Cotswold leads the way again with 5% Council Tax reduction – “the biggest cut in the country”
Parking, garden waste and leisure charges all frozen yet again. Building control fees cut by 10%.
|Release date: 24 February 2015|
Cotswold District Council Leader Lynden Stowe has today announced that the authority will be cutting its share of local residents’ Council Tax payments by 5% for 2015/16, hard on the heels of a 3% cut in 2014/15 and a 5% reduction in 2013/14. Last year’s 3% cut was hailed as the joint biggest in the country and the previous 5% cut for 2013/14 also led the field. The latest 5% reduction for 2015/16 will ensure that CDC is in the top spot in the national Council charts, and the combined reductions of 13% over the last three years also represents the best performance over that time period. In fact, taking inflation into account, and our two-year freeze prior to these cuts, this actually amounts to a real-terms cut of about 30% over 5 years.
Speaking at the Council’s annual budget setting meeting on Tuesday 24 February he confirmed the 5% cut and made an assurance that all of the Council’s frontline services would be retained while freezing charges for car parking, leisure centre and Corinium Museum admission fees, and green waste collection charges for yet another year. Building control fees are being cut by 10%.
Commenting on this achievement, Cllr Stowe said:
“It’s remarkable that we have been able to reduce Council Tax for three years in a row. Most of the savings we have achieved stem from the joint working we have undertaken with other Councils. We have developed a very close relationship with West Oxfordshire District Council over the last few years and now share around 80 posts, ranging from senior management to officer level. We have also established strong ties with Cheltenham and Forest of Dean Councils, sharing resources to carry out back-office jobs such as finance, HR and procurement (another 80 posts shared between all partners). The future looks bright as we embark on more work with these partners through the emerging 2020 Vision programme – looking ahead, this will enable us to pursue more work sharing and cost-cutting initiatives without compromising the independence or local decision-making of the participants and should save us all a total of over £50 million over ten years. Setting up the environmental services company Ubico Ltd with Cheltenham Borough Council has also been a positive experience. The company already expects to save £5 million in costs during its first five years of operations, and is currently preparing to add more Councils to its list of clients.
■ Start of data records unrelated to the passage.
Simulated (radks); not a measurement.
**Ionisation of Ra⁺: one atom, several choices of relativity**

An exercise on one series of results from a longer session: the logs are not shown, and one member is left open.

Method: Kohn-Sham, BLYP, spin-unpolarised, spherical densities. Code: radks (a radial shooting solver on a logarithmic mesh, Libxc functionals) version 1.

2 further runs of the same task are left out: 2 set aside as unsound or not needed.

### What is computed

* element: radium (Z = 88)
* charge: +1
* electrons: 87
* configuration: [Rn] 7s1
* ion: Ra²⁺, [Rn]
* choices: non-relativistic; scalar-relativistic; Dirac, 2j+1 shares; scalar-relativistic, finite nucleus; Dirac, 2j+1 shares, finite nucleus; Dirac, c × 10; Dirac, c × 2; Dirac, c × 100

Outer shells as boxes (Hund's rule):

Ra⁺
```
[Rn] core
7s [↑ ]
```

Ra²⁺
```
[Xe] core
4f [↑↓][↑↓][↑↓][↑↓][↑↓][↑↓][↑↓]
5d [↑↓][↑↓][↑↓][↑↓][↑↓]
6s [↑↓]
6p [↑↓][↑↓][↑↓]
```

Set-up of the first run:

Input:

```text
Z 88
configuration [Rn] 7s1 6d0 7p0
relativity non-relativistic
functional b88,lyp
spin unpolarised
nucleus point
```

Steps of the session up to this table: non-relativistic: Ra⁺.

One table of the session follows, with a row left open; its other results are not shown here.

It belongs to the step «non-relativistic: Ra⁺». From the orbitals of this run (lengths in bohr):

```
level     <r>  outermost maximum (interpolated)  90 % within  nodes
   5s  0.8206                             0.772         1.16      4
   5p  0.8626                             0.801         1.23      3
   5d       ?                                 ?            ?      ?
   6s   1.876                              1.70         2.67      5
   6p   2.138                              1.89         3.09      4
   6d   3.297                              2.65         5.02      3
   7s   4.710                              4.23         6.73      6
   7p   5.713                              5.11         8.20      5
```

“Freezing costs for services produces real dividends – more people are coming through the doors of CDC-owned leisure centres, and the take-up of the weekly green waste kerbside collection service continues to rise year on year. We have even reduced the cost of some parking charges and our car parks are well used as a result.This has all been achieved despite a 60% plus reduction in core government grants to the Council over the last five years.
“Our Council Tax rate is one of our key indicators when we assess our overall efficiency. We have already assessed that we are one of the best performing local authorities in the country and this 5% cut should help us keep that position.
“I have always maintained that it is not our job to take more money than we need to deliver our services to residents, and I am very pleased that we have been able to leave as much as possible in the taxpayer’s pocket. In fact, the real-terms reduction of 30% over five years means that some £4.8m has remained in the local economy to stimulate prosperity. Residents across the Cotswolds can be assured that we are obtaining the best value for money possible, thanks to our cost saving measures. Our next big step – increased partnership working with Cheltenham, Forest of Dean and West Oxfordshire Councils – will enable us to work even more efficiently, and we will continue to look for further savings.”